A Wizard’s Guide to Defensive Baking by T. Kingfisher
In the acknowledgments, the author reports that this story of fourteen-year-old apprentice baker and wizard, Mona, was repeatedly rejected for being too dark for a children’s book. So, it eventually got published under the name T. Kingfisher, which is the name Ursula Vernon uses for her books for grown-ups. I think the story would be delightful for any age. The only thing Mona does which might cause any consternation in a young adult is continually reminding the reader that she is “only fourteen.”
The story does start with a dead body in Mona’s aunt’s bakery, though. Perhaps this would be more upsetting if it weren’t described with Kingfisher’s usual breezy humor; a first-person voice who notices that the blood is “definitely not raspberry filling” and that the murdered person’s socks sadly don’t match. Mona continues in the same unruffled, practical voice even when confronted with corrupt Inquisitors and armies of Carex mercenaries at her city’s gates.

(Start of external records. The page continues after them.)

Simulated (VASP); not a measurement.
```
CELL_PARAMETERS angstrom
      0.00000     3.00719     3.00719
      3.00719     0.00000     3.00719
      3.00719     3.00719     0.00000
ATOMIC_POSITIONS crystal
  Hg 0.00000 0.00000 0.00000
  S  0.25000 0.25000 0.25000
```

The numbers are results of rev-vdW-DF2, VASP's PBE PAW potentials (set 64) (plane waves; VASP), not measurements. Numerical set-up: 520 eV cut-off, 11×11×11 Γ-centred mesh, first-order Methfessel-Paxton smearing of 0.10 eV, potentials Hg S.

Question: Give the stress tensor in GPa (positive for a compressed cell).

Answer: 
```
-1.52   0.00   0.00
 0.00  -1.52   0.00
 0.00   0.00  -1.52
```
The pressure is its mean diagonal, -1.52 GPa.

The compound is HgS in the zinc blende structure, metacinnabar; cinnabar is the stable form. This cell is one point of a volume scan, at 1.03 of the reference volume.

According to Mona, she is not much of a wizard. Her magic lies only in making the best sourdough in the city and briefly animating dancing gingerbread men. She keeps her possibly sentient sourdough starter (named Bob) in the basement at the bakery. But the impressive wizards who are supposed to defend the city are called away, and the people whose magic is deemed inconsequential must step up. Mona’s cleverness and courage and, of course, magical talent for making bread, have to be enough.